‘Basically playing for pizza’: Remembering Sean Payton’s six-month run as the QB of the Leicester Panthers

‘Basically playing for pizza’: Remembering Sean Payton’s six-month run as the QB of the Leicester Panthers

LONDON — It exists as one line of Sean Payton’s football resumé, a list that includes 173 regular-season wins as an NFL coach, a Super Bowl victory and several record-setting seasons on offense. But Payton the coach was once Payton the aspiring player — an Illinois Yankee in King Arthur’s Court.

In 1988, he spent a six-month stint in England as a quarterback clinging to a last chance to play the game that has since become his livelihood. Payton is making his third trip to England as a head coach — this time with the Denver Broncos, who face the New York Jets Sunday at Tottenham Hotspur Stadium (9:30 a.m. ET, NFL Network) — but he was once behind center for the Leicester Panthers.

“I was 23 years old,” Payton said. “Right out of college and basically playing for pizza, because you enjoyed it. It was a good six months.”

Leicester is a city of roughly 370,000 in the East Midlands section of England, roughly 103 miles northwest of Tottenham Hotspur Stadium. Its sporting pinnacle was Leicester City F.C.’s run to the 2015-16 Premier League title after facing £5,000-1 preseason odds.

In 1988, the Leicester Panthers were a part of what was called the Budweiser National League (the league is now called the British American Football Association). After Payton’s playing career at Eastern Illinois had ended, in which he threw for more than 10,000 yards, he had played for two Arena Football League teams, the Ottawa Rough Riders of the Canadian Football League and briefly as a replacement player for the Chicago Bears during the 1987 NFL players strike.

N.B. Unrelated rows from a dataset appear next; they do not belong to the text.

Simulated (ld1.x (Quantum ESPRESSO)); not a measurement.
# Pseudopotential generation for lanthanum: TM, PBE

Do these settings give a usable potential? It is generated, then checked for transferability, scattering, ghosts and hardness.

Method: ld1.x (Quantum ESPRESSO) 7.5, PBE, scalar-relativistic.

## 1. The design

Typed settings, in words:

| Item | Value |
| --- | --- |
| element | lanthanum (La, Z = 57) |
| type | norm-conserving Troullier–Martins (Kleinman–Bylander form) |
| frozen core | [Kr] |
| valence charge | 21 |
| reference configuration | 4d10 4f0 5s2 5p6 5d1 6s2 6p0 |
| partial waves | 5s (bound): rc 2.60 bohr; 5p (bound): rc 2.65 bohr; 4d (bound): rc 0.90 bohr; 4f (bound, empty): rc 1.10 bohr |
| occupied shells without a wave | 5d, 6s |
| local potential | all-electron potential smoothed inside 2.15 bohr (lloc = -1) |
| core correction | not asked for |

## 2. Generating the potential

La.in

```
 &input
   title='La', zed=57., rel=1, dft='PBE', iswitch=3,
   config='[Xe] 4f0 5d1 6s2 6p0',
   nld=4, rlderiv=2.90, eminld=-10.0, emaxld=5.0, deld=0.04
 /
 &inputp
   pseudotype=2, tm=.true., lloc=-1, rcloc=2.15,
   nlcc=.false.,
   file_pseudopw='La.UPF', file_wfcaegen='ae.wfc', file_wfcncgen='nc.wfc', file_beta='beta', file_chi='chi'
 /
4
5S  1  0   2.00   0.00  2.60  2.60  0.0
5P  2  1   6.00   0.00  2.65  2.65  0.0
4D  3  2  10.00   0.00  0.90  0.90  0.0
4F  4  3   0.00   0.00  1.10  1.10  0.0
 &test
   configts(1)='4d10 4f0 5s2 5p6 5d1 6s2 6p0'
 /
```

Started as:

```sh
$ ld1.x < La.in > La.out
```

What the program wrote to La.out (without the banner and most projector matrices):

And he wondered what might be next.

“I’d been in the Arena league, I’d been up in the CFL … just finished playing during that [NFL] strike season and was getting ready to kind of get into coaching,” Payton said. “Then the owner of the [Leicester Panthers] had reached out, Barry Wardle. … I can remember my mother saying, ‘All of your friends are getting married, and they have health insurance, and what are you doing?'”

At that time, each team in the BAFA — which has American football teams for adults and youth players throughout Great Britain — was allowed to sign a maximum of four U.S.-born players. Payton, who still wanted to play despite having recently been released from the CFL, took a chance on a team he didn’t know existed in a city he had to look up on a map.

Payton said he basically served as a player-coach for the Panthers, due to his extensive game experience in comparison to his teammates and the fact that he played QB. That meant he and the other U.S.-born players had to create practice plans for teammates who often squeezed evening practices and weekend games around their day jobs.

“Practice would be 5:30ish, so when everyone was finished working, we’d go for a couple hours,” Payton said. “For them, it was the love of the game, and the four [American-born players] lived in a house. We’d go work out in the mornings, play some golf, put practice plans together. … They had all sorts of jobs, I’m telling you, from bouncers to construction.”

Most of the current Broncos were not aware of Payton’s late-1980s European junket. Asked about it this week as the Broncos wrapped up practice at Tottenham Hotspur Stadium, edge rusher Jonathon Cooper could only raise an eyebrow.

“No, I didn’t know that,” Cooper said. “But that’s why he likes it out here so much, he’s enjoying himself.”

“He’s talked about his past football experience,” Broncos wide receiver Courtland Sutton added. “The biggest thing is that he’s always saying he’s been cut before. … He does like to tell us that he’s played before … but I think he likes talking about his coaching experience more than his playing experience. [But] it’s cool that he played here, shoot, in the 80s.”

At the end of the 1988 regular season, Payton finally faced the fork in his career road. He had tried to pursue potential openings to be a graduate assistant for a college team while in England, and San Diego State returned his call.

But Payton has said the offer came with one requirement — he had to be in San Diego in three days. So, after a transatlantic flight to Chicago and one car repair in Denver, Payton began his coaching career with the Aztecs.

“It’s easiest to say you want to play until everyone tells you to go home,” Payton said. “So, I got to that point where everyone told you to go home and then it’s like, ‘Well I don’t want to leave [the game]. What else can I do?’ My dad worked in a suit every day, got dressed, took a bus to a train, train to the city, and I knew I didn’t want to do that.”

After Wednesday’s practice, Payton said he hoped some of his former Leicester teammates would be able to attend Friday’s Broncos practice. Four of them did, and the Broncos also hosted the Panthers’ under-17 team as well.

“There weren’t many Americans [in 1988],” Payton said. “We were treated great … I think [I have] a jersey somewhere, pictures. But more importantly, again, not the physical, it’s all the memories. That’s the thing that was the best part of it.”